Our lives are so goal-oriented. We often have targets or goals in mind for ourselves, and we spend time working towards them. Once we have attained our goal, we set new goals for ourselves. Whether it be to save money for a holiday, pass an exam, or gain a qualification. We have to ability to achieve great things in our lives and to feel happy when we achieve our goals.
Yoga with a Goal
Most people start to practice yoga with a goal in mind. It’s how we approach the rest of our lives so how is yoga different? People go to yoga classes to help the body recover from a physical injury, to release tension, to gain strength and flexibility, to learn to relax or even to reach enlightenment. These are all wonderful and valid reasons to practice yoga, but with only this goal seeking in mind, many people will give up on their practice as they are unlikely to see the results that they want fast enough.
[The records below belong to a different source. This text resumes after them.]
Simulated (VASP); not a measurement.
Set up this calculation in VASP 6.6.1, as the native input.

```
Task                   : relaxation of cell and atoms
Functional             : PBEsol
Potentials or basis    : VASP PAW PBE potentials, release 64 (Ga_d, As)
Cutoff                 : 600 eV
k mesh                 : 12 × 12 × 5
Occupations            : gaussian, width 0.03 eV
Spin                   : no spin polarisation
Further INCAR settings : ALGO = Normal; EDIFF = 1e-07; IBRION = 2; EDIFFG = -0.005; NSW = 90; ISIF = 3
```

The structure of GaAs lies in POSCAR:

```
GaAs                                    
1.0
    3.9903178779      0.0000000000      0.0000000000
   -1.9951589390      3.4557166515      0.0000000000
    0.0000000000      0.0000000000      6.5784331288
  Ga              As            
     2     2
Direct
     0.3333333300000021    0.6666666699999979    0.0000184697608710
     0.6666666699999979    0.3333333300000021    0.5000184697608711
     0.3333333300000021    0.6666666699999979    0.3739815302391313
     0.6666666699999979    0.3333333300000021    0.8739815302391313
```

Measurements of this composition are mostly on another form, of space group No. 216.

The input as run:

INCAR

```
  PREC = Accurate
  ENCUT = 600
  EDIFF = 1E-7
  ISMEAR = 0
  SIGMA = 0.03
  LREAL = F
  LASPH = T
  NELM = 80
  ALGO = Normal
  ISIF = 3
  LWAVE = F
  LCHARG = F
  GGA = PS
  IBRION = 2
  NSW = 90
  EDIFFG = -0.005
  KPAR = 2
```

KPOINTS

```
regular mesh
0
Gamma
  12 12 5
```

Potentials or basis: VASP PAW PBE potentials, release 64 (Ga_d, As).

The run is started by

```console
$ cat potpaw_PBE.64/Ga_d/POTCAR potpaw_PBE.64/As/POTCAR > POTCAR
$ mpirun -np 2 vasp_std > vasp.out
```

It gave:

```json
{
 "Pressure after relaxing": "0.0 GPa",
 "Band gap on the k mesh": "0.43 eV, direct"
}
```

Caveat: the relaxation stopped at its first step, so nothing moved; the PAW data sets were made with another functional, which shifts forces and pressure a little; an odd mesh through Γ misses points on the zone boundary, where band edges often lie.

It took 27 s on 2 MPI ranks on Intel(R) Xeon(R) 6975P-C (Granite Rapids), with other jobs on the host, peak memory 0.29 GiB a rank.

When you practice yoga regularly over an extended period of time, you will undoubtedly see changes in your body and mind. However, these changes are so gradual and that they are unlikely to keep you motivated to practice. In our fast paced world, we want results and we want them fast.
So this is why these goals should be secondary in your yoga practice, and I would like to introduce a new view point to you. Every single yoga practice takes you into a new moment, into a new and unique breath that you have never breathed before. The goal you think you might reach by continuously practicing yoga is just an illusion. You are already at your destination. You have already reached your goal.
Yoga is the key to the present moment
Everyday when you roll out your mat is a completely new day. Some days you will feel relaxed and able to do all of the poses, but sometimes you will feel as stiff as your first day on the mat and won’t be able to go deep into any of the poses that you were doing the day before. And it can be incredibly frustrating, especially if that is your only reason for practicing yoga. Or perhaps you have been practicing meditation and have ‘reached’ a level where you can sit in stillness for 20 minutes. And then you have a bad week. You are feeling sad, you are feeling doubtful, empty, full of thoughts. You may feel that all of your time meditating has been for nothing. The fact is, you cannot accumulate time in meditation. Every time you practice is a fresh moment and will present a different experience to you, if you can just watch and allow all to be as it is.
This is true yoga and meditation. Not thinking about what you did last week, or how good you felt yesterday, but how terrible and anxious you feel now, and what does it all mean? and what have I done wrong? and why isn’t it working? It’s creating the time and space to observe and see whats arising within the space that is you, right now. The thoughts and thought patterns, the areas of tension in the body, the depth of the breath. Watching it all without judgement. Not rejecting the things you think you shouldn’t feel, because you only want to feel good. Life offers us a huge range of emotion and feeling, of joy and sorrow, of tension and relaxation. It will come and go whether we accept it or not. But rejecting it only makes it harder on ourselves. Creating space for ALL of your experiences, watching without judgement and allowing what is is the real practice.
So if you need a goal to works towards, let it be this. Let every day’s practice help you to experience the aliveness of your body and your breath in the moment. To let go of what you can let go of right now. Move, breathe and stretch today’s tensions away without judgement and ego, watching and allowing yourself to be exactly as you are today.